Luke Stellini (pictured), European Product Director, Invesco Henley European Equity Team, examines growing evidence of a recovery in the European stockmarkets.

The year-to-date outperformance of European stockmarkets has surprised many investors. Rather than seeing this as a blip, Invesco Perpetual’s European equity experts believe that some of the underlying reasons for Europe’s early leadership are sustainable. They see substantial evidence of a sustainable recovery in sentiment as the continent continues to navigate away from the storm of default risk that drove extreme antipathy towards the region in 2010.

The combination of an ongoing improvement in sentiment and the low levels of expectations make us confident that the outlook for European equity returns is positive

The early part of 2011 has seen a reversal of the dominant markets and sectors from 2010. Year to date, developed has trumped developing and, within developed, the perennial laggard that is Europe has led the way. We believe this is more than a spell of premature elation based on temporary drivers such as short covering. The important message conveyed by this development is that starting points matter because the consensus can change, with triggers for a reassessment of the consensus notoriously difficult to predict.

Several factors illustrate Europe’s attractive starting point. In valuation terms, Europe looks cheap on the basis of long-term PE, price-to-book ratios and yield comparisons with fixed income. Eurozone institutions’ equity exposure is at a historical low, with any uptrend likely to benefit the domestic asset class disproportionately. In addition, the consensus established over many quarters has been of emerging market growth and developed market debt and stagnation, with Europe taking centre stage as the most challenged by leverage and structures that impede its recovery. Investor sentiment, as measured by flows, has reflected these contrasting views.
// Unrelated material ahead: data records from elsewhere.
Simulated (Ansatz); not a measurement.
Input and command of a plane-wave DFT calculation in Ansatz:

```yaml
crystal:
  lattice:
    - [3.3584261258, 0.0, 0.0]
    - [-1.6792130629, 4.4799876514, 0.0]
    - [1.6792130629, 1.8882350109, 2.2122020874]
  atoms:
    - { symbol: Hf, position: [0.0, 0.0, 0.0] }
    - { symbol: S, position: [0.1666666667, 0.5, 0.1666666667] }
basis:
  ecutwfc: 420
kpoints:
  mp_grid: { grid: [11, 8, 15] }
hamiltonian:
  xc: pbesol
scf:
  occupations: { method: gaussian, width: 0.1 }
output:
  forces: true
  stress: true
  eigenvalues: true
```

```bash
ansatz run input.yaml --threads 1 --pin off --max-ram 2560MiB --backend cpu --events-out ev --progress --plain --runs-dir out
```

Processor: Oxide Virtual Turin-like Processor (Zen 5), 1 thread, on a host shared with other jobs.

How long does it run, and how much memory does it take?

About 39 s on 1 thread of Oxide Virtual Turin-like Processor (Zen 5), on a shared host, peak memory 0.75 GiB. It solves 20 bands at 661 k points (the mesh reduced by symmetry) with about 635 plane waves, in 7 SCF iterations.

With starting points so low, any improvement in sentiment can be strongly felt as witnessed by market movements year to date. There is a subtle change in consensus in Europe driven by an increasing credibility of policy makers’ response to the crisis and an improved backdrop for funding by peripheral countries. Macro data in Europe have also helped convince market participants that the recovery is firmly rooted.

All the while, the “consensus love affair with all things emerging market” has been tested as inflation concerns and the North African revolutions have weighed on developing market performance. Starting points matter and, as the consensus gets stronger, the risk of halo slippage increases with it.